Salary-cap increase makes for ‘more fun’ NHL off-season

Salary-cap increase makes for ‘more fun’ NHL off-season

Thanks, Vegas.

The Stanley Cup Final run of the expansion Golden Knights contributed to what is expected to be a healthy increase for the salary cap, giving NHL teams more freedom to make deals. With elite centre John Tavares, top defenceman John Carlson and a strong group of free agents available soon, the ceiling for player spending will rise to between $78 and $82 million from $75 million.
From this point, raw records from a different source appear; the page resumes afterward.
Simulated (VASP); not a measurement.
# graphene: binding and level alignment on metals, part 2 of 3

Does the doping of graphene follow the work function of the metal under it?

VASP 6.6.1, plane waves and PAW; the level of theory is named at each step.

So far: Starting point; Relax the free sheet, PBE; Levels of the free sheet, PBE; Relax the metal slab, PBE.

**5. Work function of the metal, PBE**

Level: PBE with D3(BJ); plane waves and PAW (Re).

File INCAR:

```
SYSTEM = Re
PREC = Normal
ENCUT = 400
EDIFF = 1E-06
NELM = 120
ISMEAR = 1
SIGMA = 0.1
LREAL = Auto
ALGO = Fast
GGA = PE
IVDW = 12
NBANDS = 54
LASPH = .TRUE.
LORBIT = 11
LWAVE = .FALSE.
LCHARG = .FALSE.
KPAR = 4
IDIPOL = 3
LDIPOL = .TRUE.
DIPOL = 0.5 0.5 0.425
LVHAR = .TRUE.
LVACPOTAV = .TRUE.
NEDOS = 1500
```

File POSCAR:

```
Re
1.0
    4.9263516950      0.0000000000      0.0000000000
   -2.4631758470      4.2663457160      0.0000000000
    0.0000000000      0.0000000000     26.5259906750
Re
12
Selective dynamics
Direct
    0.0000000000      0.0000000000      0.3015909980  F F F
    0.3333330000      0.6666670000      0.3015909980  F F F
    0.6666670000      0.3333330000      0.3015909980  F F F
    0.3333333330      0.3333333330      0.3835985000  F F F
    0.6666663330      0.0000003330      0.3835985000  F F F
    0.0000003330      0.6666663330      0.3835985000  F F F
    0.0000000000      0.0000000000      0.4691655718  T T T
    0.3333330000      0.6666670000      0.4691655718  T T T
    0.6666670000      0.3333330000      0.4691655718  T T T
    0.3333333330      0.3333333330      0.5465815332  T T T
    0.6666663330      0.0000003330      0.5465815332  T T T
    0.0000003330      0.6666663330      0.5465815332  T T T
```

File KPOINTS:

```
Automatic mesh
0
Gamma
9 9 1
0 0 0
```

“The higher the better,” said Brian MacLellan, whose Washington Capitals won the Stanley Cup. “It makes it a lot more fun.”

Gentlemen, open your wallets — players like Tavares, Carlson and forwards James van Riemsdyk and Paul Stastny won’t come cheap.

With GMs meeting Thursday in Dallas ahead of this weekend’s draft, trade talk is percolating before free agency opens July 1. Ottawa has already traded winger Mike Hoffman, and Buffalo centre Ryan O’Reilly, Pittsburgh forward Phil Kessel, Montreal captain Max Pacioretty and Washington backup goaltender Philipp Grubauer could all be on the move.

Ottawa captain Erik Karlsson is the star who will go to the highest bidder if the Senators are willing to trade the Norris Trophy-winning defenceman with one year remaining on his contract. GM Pierre Dorion seemed to be in a tough spot after it was revealed last week that Karlsson’s wife had filed an order of protection against Hoffman’s girlfriend, Monika Caryk, alleging harassment and bullying. He solved that issue by acquiring Mikkel Boedker from the San Jose Sharks for Hoffman in the first major trade of the off-season.

San Jose flipped Hoffman to Florida soon thereafter, freeing up salary-cap space to pursue Tavares or Russian standout Ilya Kovalchuk. The Panthers got a 20-goal scorer in Hoffman, who’s just 28.

More immediate decisions await the Islanders and Capitals. New York could make a move to re-sign Tavares before he can begin speaking with other teams on Monday, and recently hired president of hockey operations Lou Lamoriello has to hire a new coach.

The Islanders might’ve gotten a fortunate bounce when Barry Trotz resigned from his job with Washington less than two weeks after lifting the Cup. Re-signing Tavares and hiring a replacement for fired coach Doug Weight go hand-in-hand.

If it doesn’t work out and Tavares hits the open market, a contract with an annual salary approaching Connor McDavid’s $12.5 million isn’t out of the question. Nashville GM David Poile said cap situations put five or six teams in position for top-end free agents — and knock about half the league out of the running.

“We all have different commitments already of contracts,” Poile said. “Some teams have a lot of room. Some teams don’t have very much room.”

Big-revenue teams with money to spend include the retooling New York Rangers and the rising Toronto Maple Leafs. The Rangers are among several teams linked to Kovalchuk, the 35-year-old winger who’s looking to return to the NHL after five seasons in the Kontinental Hockey League.

Former Los Angeles Kings defenceman Slava Voynov, who won an Olympic gold medal with Kovalchuk, is back in the U.S. and could be on the way to returning. Voynov was convicted of domestic abuse and is suspended indefinitely by the NHL, which makes it unclear how a team will pave the way for him to play.

“Right now he’s a suspended player, and until anything changes there, I don’t think we’re in a position to comment any further,” Kings GM Rob Blake said. “A lot of this has to take place between him, his agent and the National Hockey League.”

Dozens of current free agents don’t know where they’ll be playing next season. Beyond Tavares, Carlson is the most in-demand pending free agent after leading all defencemen in regular-season and playoff points.

Carlson plans to have his day with the Stanley Cup in Washington, but because of the uncertainty of the off-season, there’s no guarantee he’ll be there this fall.

“We’ll see what happens,” Carlson said. “I love it here and all that, I want to stay here, but there’s more to it than that.”